Wind is less expensive per kilowatt than solar or other renewable energy and is competitive with some other types of thermal energy as well. But without federal government incentives, these renewable sources of energy would suffer. Approximately 7% of electricity generated nationwide is from renewable energy. Most states have adopted renewable energy standards set between 20% and 25% within a 10 to 15-year timeframe.
Renewable energy sources are wind farms, solar energy farms, geothermal, biomass energy, and water energy.
Solar energy projects typically cost $3,000,000 to $5,000,000 per megawatt of installed power, while wind turbine manufacturers indicate an installed cost of $1,000,000 to $2,000,000 per megawatt. In order to meet the United States goal of 20% wind power by 2030, it will be necessary to install up to 7,000 wind turbines per year, which is a very aggressive goal.
The three most important geographic characteristics that dictate placement of any likely renewable energy project include (1) availability of resources, (2) availability of land, and (3) proximity to a power grid. One of the most important characteristics of a utility scaled wind farm is a power purchase agreement. This is where a utility has committed to buy power that the wind farm may generate. Historically, energy land sales in Southern California show a significant trend in that premiums for entitled tracts earmarked for solar or wind farms, or other renewable energy, and in close proximity to transmission capacity bring premiums to land values. It may be pointed out that the premium should not be attributed to the land, but should be attributed to the entitlements for a wind farm or other renewable energy.

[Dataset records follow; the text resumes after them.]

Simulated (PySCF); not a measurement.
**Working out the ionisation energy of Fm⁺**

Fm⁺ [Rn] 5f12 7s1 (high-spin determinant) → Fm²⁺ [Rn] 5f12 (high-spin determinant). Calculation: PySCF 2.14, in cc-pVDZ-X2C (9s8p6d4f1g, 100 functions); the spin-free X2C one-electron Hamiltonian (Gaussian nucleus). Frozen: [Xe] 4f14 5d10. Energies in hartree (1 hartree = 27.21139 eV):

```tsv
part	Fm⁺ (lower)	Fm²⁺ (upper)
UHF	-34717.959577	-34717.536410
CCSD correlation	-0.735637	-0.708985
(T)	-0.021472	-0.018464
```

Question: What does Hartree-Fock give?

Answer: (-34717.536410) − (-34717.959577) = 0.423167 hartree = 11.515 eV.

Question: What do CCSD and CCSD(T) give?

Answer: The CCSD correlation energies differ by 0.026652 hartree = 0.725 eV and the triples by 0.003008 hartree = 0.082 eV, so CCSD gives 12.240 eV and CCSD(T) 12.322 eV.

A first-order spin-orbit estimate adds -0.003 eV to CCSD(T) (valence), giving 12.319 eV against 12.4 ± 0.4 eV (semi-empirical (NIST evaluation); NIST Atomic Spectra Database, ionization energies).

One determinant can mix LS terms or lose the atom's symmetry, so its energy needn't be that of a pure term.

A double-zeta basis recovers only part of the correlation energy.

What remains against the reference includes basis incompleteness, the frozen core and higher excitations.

In order to appraise a wind farm, a site area must be determined, entitlements for a wind farm must be secured, and turbine sizes must be accounted for. Each turbine has a capacity of 1.5 to 3.0 megawatts, and their heights are 280 to 300 feet. A discounted cash flow model must include land costs, construction costs (site entitlements, off-site costs, installed costs of wind turbines), and any ITC or PTC offsets. Permitting and construction schedule must be considered, and projected installed power output and projected PPA rate and reversion considered as well. Subsequent to this, the appraiser then calculates net present value using a discounted cash flow model per yield capitalization approach.
Remember, what is important in the valuation of a wind farm is (1) the presence of a power purchase agreement, and (2) the eligibility of a developer for production tax credits or other subsidies to offset construction costs.